Stream: Archive Mirror: Isabelle Users Mailing List

Topic: [isabelle] the hereditarily finite sets


view this post on Zulip Email Gateway (Aug 18 2022 at 19:21):

From: Lawrence Paulson <lp15@cam.ac.uk>
Is anybody aware of a formalisation of the hereditarily finite sets in Isabelle/HOL?

This would be a type hf along with constructors
empty :: hf
insert :: hf => hf => hf
with a membership relation defined by
member x (insert y z) == x=y | member x z
and also satisfying extensionality:
x=y <-> (ALL z. member z x = member z y)

(In Isabelle/ZF, the hereditarily finite sets are precisely the elements of Vset(nat).)

Larry

view this post on Zulip Email Gateway (Aug 18 2022 at 19:21):

From: Andreas Lochbihler <andreas.lochbihler@kit.edu>
Hi Larry,

The FinFun formalisation in the AFP contains until Isabelle2011-1 defines such a type in theory FinFunSet. Adapting it to the pred/set-distinction, I recently (ID b7aa87989f3a) changed it from sets to predicates, so it is called FinFunPred in the development branch of the AFP.

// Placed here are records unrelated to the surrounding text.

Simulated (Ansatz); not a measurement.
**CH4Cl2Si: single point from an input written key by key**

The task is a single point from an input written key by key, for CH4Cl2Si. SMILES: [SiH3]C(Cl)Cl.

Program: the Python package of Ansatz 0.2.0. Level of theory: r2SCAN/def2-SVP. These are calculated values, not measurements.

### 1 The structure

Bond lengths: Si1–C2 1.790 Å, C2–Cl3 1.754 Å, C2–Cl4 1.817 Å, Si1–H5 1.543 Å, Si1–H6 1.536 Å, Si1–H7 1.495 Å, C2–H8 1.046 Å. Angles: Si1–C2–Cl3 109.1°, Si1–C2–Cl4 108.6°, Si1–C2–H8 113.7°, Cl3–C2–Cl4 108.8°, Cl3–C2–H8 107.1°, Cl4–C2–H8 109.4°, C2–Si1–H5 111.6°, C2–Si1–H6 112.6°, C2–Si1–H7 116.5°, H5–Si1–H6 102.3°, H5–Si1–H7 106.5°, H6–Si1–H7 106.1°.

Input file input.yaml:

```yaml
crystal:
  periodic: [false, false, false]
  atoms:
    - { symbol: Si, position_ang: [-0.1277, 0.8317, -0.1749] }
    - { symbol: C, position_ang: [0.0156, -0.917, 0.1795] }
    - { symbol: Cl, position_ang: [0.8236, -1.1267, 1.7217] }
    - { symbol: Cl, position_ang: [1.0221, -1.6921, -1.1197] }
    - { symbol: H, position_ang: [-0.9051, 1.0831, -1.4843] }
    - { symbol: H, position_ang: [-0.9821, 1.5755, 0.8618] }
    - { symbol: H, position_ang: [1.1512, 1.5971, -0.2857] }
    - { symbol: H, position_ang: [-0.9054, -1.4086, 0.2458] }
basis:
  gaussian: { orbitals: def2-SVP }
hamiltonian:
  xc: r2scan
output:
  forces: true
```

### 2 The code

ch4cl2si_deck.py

Actually, it specialises the more general type 'a =>f 'b with constructors
finfun_const :: 'b => ('a =>f 'b)
finfun_update :: ('a =>f 'b) => 'a => 'b => ('a =>f 'b)
and an application operator finfun_apply :: ('a =>f 'b) => 'a => 'b
finfun_apply (finfun_update f x y) z = (if z = x then y else finfun_apply f z
f = g <--> (ALL x. finfun_apply f x = finfun_apply g x)
holds. FinFunSet (or FinFunPred) specialise 'b to bool and thus yield hereditarily finite sets or predicates.

Andreas

view this post on Zulip Email Gateway (Aug 18 2022 at 19:21):

From: Lawrence Paulson <lp15@cam.ac.uk>
Thanks, but I believe that you are describing finite sets rather than hereditarily finite sets. I should have mentioned, the membership function should have the following type:

member :: hf => hf => bool

That is, we have one single type rather than separate types of sets and elements.

It sounds like this hasn't been formalised before...?

Larry

view this post on Zulip Email Gateway (Aug 18 2022 at 19:21):

From: Andreas Lochbihler <andreas.lochbihler@kit.edu>
Hi Larry,

You are right, FinFun sets are ordinary finite sets or predicates.

Andreas

view this post on Zulip Email Gateway (Aug 18 2022 at 19:21):

From: Brian Huffman <huffman@in.tum.de>
I don't know of a pre-existing formalization, but I couldn't resist
looking for a way to formalize this myself. I found an approach that
looks promising:

Start with a "raw" tree datatype using lists instead of finite sets:

datatype hf0 = Node "hf0 list"
(or equivalently, datatype hf0 = Empty | Insert hf0 hf0)

Define a linear order on type hf0 using a lexicographic order on the
lists. Then define a predicate "normal :: hf0 => bool" asserting that
all lists in the whole tree are in strict sorted order. Finally,
define type hf as a subtype:

typedef hf = "{a. normal a}"

I got as far as defining insert and member on type hf, but I didn't
prove extensionality. For this, I guess you would need a lemma stating
that "set xs = set ys ==> xs = ys" for strictly sorted lists xs and
ys. There might be some relevant stuff in List.thy already, but I'm
not sure.

view this post on Zulip Email Gateway (Aug 18 2022 at 19:22):

From: Andrei Popescu <uuomul@yahoo.com>
Dear Larry, 
We (Dmitriy Traytel, Jasmin Blanchette and myself) are prototyping a new (co)datatype package for Isabelle/HOL allowing for nonfree type constructors.  With this package, hereditarily finite sets can simply be defined as 
datatype hfset = Fold hfset fset
where 'a fset is the type of finite sets, as defined, e.g., in HOL/Quotient_Examples/FSet.  
The package proves the expected distinctness, cases, induction and recursion theorems. However, it is currently in a rather raw form.   I have used the package to define the type "hfset".  To avoid any dependency on our files, I have extracted the relevant types, constants and theorems in the attached theory HFSET.thy that only depends on HOL/Quotient_Examples/FSet.  If you are interested, we can also send you the proved version including its prerequisites.    
The package can also be used to define things like finite possibly non-well-founded sets, as 
codatatype hfset = Fold hfset fset
or heredinarily k-sets, where k is a fixed cardinal.  
All the best,    Andrei 
PS: The attached paper describes the new package.